Adapted from The Midnight Sun Memo, a newsletter project from your humble Midnight Sun editor. For everyone who’s been asking about keeping up via email or how to support the work we’ve been doing here, we finally have an answer in this nifty newsletter… which comes with two free editions per week and extras for subscribers (though, as you might have learned from following this blog, the schedule can’t be entirely guaranteed). Sign up now!
The four-candidate slate—Republicans Sarah Palin and Nick Begich, Democrat Mary Peltola and independent Al Gross—is set to head to the ranked-choice special election on Aug. 16, but before we dive into early wild speculation about the race, we need to talk about the number of rejected ballots in the state’s first by-mail election.
With 155,326 mail ballots returned to the state, as of the ballot statistics released Wednesday afternoon, the state has rejected 6,205 ballots from being counted.
The reasons for these rejections vary, but some of the most common reasons are because the ballots lacked a witness signature, identifier, voter signature or a postmark by election day. The state doesn’t use a signature verification system like Anchorage does, so that wouldn’t be the case here (nor would the implementation of Ballot Measure 2’s election reforms be at play) but there also isn’t a system for voters to fix problems—a process known as “curing”—like Anchorage has. The state plans to notify voters by mailed letter 10 days after the election is certified.
In raw numbers, it’s by far the highest number of rejected ballots in any election covered in the statistics published by the state—which go back to the 2016 primary election—and that would make sense given it’s also the state’s first by-mail election. Over the past six elections covered by those statistics, Alaskans have returned 201,848 mail ballots—technically referred to as absentee by-mail voting—and the state has rejected 3,569 mail ballots over that time period.
But there’s also a lot of different ways to judge the rejection rate. In terms of percentages, the rejection rate over those past six elections averages out to 3.64% of all mail ballots being rejected. This year’s election currently stands at 3.99%.
As far as this special election is concerned, though, the critical takeaway is the rejection rates varied wildly depending on what part of the state they were coming from. The four rural Alaska districts—spanning from the Bristol Bay/Aleutians district to the North Slope district—all had rejection percentages that crossed the 10% mark with 1,028 rejections out of the 7,511 ballots that have been returned so far.
The Bethel/Lower Kuskokwim’s House District 38 stands out with a rejection rate of 16.91% or 359 ballots rejected of 2,123 that have been returned. Rates are similarly high throughout Anchorage, too, with the Mountain View House District 19 reporting an 8.92% rejection rate with 174 rejections out of the 1,951 ballots that have been returned.

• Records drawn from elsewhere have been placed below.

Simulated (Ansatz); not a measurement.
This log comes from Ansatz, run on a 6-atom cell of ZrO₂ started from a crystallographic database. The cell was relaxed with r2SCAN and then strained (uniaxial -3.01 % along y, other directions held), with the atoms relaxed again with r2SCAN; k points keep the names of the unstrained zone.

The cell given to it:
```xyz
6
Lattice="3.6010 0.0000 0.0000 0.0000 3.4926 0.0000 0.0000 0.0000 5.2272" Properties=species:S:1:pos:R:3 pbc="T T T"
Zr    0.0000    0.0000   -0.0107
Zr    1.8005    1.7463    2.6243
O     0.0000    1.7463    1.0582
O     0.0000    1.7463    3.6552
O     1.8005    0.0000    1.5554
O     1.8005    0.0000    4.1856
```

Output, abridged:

While we won’t have a good look at just why these ballots were rejected until after the certification of the vote, what stands out to me is that these districts are all have higher concentrations of non-English speaking voters than compared to the rest of Alaska. Between the increasing use of by-mail voting and the shifting requirements to ensure your votes count (more on that below), I would wonder if the messaging about ballot requirements is breaking through the same way it has in other districts.
A look back at a drop in the bucket
To understand these rejection rates better, I spent the last couple days looking through the ballot statistics of the previous six elections: The general and primary elections from 2020, 2018 and 2016. You can find my work here on Google Sheets, with the various things broken down into the sheets accessible at the bottom of the page.
If you’re looking solely at the rejection rate, then this year isn’t exactly an anomaly. The 2016 primary, for example, saw 5.67% of all mail ballots rejected. There have been several instances where the percentage of rejected ballots for a House district have crossed the 10% threshold with a couple that broke 25%. House District 38—the Bethel/Lower Kuskokwim district with the highest rejection rate in this election—had a rejection rate of 35.29% in the 2016 primary election.
While there have been higher rejection rates in the past, it’s important to keep in mind that mail voting was not widely used in those elections. When we talk about a 35.29% rejection rate for House District 38 in the 2016 primary, we’re talking about a year where 6 of 17 absentee by-mail ballots were rejected. That statewide rejection rate of 5.67% in the 2016 primary elections is based off 315 ballots of the 5,560 cast being rejected.
Sidenote: These extremely low numbers make me hesitate from drawing too many conclusions as some could be outliers rather than indicative of a long-running trend. Still, examining these different districts, it appears there’s certainly a trend of some districts regularly having higher rejection rates for mail ballots.
Still, even though previous years contain some eye-popping numbers for the percentage of mail ballots that were rejected, those rejections represent only a sliver of a sliver of the total number of ballots cast in those elections.
For example, the city of Fairbanks has three cases where the ballot rejection rates in a House district was above 10% of mail ballots. Those percentages, though, reflected a grand total of 40 ballots rejected out of 273 by-mail ballots that were returned. A vast majority of voters cast their ballots with other methods, with 3,904 total votes counted across those three instances. It may be a 14.6% rejection rate for mail ballots, but it affected less than 1% of all votes cast in that district.
It’s a similar story for rural Alaska districts. The 2016 primary election where the Bethel/Lower Kuskokwim had the 35.29% rejection rate for mail ballots saw a grand total of 2,908 votes ultimately counted. The 6 rejected mail ballots accounted for less than 0.2% of the total votes cast.
Those huge rejection rates of the past only affected a tiny fraction of the overall votes cast. It means the problem has never been huge compared to the total votes cast, but it’s amplified significantly in a by-mail election. This year’s rejection rates may be lower than the highs set in the 2016 primary election, but they’re being applied to many, many more ballots. The 16.91% rejection rate that the Bethel/Lower Kuskokwim district may be about half of its highest-ever rejection rate, but because most ballots were cast via mail that rate applies to all 2,123 ballots that have been sent in. The 359 rejected ballots from that district are nearly nine times more than all the ballots rejected over the last six elections combined.
Exactly what has caused this trend and what, if anything, the state should be doing about it is a story for another day but it’s hard to overlook the fact that voters in rural Alaska and a handful of other areas of the state have consistently—for whatever reason—seen a larger number of their mail ballots not counted than other areas of the state.